Boris Johnson has waded into the row over Rishi Sunak’s plans to U-turn on some of the government’s net zero commitments, warning his successor that he “cannot afford to falter now” or “lose our ambition” for the country.
The former prime minister, who oversaw the introduction of many of the targets during his tenure, said “businesses must have certainty” about the UK’s net zero commitments, as companies reacted with alarm to the potential policy shift.
The business backlash to Sunak’s plans, which are an attempt to create a dividing line with Labour before the next election, forced Sunak to bring forward a speech to Wednesday to fend off criticism that the move would deter firms from investing in Britain.
Johnson, who is no longer an MP, is the most senior Conservative yet to condemn the decision to water down the targets, a move that it is argued could cost jobs, put up energy bills and damage the UK’s international reputation.
Sunak held a hastily arranged call with cabinet ministers on Wednesday morning after speculation about his net zero plans emerged on Tuesday night.
In a statement, Johnson said: “Business must have certainty about our net zero commitments. This country leads on tackling climate change and in creating new green technology. The green industrial revolution is already generating huge numbers of high-quality jobs and helping to drive growth and level up our country. Business and industry – such as motor manufacturing – are rightly making vast investments in these new technologies.
“It is those investments that will produce a low-carbon future – at lower costs for British families. It is crucial that we give those businesses confidence that government is still committed to net zero and can see the way ahead. We cannot afford to falter now or in any way lose our ambition for this country.”
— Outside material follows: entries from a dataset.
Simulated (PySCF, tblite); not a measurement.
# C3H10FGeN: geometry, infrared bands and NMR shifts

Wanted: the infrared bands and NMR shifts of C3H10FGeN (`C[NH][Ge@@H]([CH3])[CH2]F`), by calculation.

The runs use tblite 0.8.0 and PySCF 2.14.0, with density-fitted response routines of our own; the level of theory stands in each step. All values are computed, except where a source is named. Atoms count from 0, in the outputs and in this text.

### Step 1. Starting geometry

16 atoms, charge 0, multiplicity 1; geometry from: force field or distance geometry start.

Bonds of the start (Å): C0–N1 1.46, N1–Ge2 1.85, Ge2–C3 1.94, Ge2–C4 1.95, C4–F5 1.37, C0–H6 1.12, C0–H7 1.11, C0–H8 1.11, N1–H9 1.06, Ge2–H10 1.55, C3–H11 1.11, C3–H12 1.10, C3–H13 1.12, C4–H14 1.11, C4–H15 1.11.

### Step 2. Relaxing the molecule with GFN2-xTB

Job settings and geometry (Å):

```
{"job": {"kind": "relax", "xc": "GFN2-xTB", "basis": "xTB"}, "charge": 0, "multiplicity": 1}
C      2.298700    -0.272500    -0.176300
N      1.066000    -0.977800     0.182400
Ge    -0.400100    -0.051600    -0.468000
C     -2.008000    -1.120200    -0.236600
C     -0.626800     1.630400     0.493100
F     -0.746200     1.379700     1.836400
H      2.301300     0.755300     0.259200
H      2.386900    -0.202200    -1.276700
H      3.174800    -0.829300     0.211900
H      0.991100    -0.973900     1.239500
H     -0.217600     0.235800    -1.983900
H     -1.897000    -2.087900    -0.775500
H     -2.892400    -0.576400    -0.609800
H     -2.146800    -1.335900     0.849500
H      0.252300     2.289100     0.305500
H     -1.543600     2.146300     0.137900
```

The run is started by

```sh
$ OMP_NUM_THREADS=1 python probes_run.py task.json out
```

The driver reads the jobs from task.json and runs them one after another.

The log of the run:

After his climate proposals leaked on Tuesday, Sunak said the government remained committed to the net zero target but planned to hit it in a “better, more proportionate” way.
In an apparent dig at Johnson, he said politicians of “all the stripes” had not been honest about “costs and trade-offs”, and he accused previous governments of taking “the easy way out, saying we can have it all”.
The Guardian understands that the move will include delaying a ban on the sale of new petrol and diesel cars, currently due in 2030, watering down the phasing out of gas boilers and dropping plans for new energy efficiency targets for private rented homes.
However, Sunak has recommitted to the target of net zero emissions by 2050, insisting his government was not “losing our ambition or abandoning our commitments” on the climate crisis.
The potential policy shift also alarmed the car industry, which has invested on the basis of a 2030 shift away from petrol and diesel. Ford UK’s chairwoman, Lisa Brankin, said: “Our business needs three things from the UK government: ambition, commitment and consistency. A relaxation of 2030 would undermine all three.”
Chris Norbury, the chief executive of the E.ON energy firm in the UK, said the move would be a “misstep on many levels” as he hit out at the “false argument” that green policies could only come at a cost, arguing they delivered affordable energy while boosting jobs.
“In our homes and communities we risk condemning people to many more years of living in cold and draughty homes that are expensive to heat, in cities clogged with dirty air from fossil fuels, missing out on the economic regeneration this ambition brings,” he said.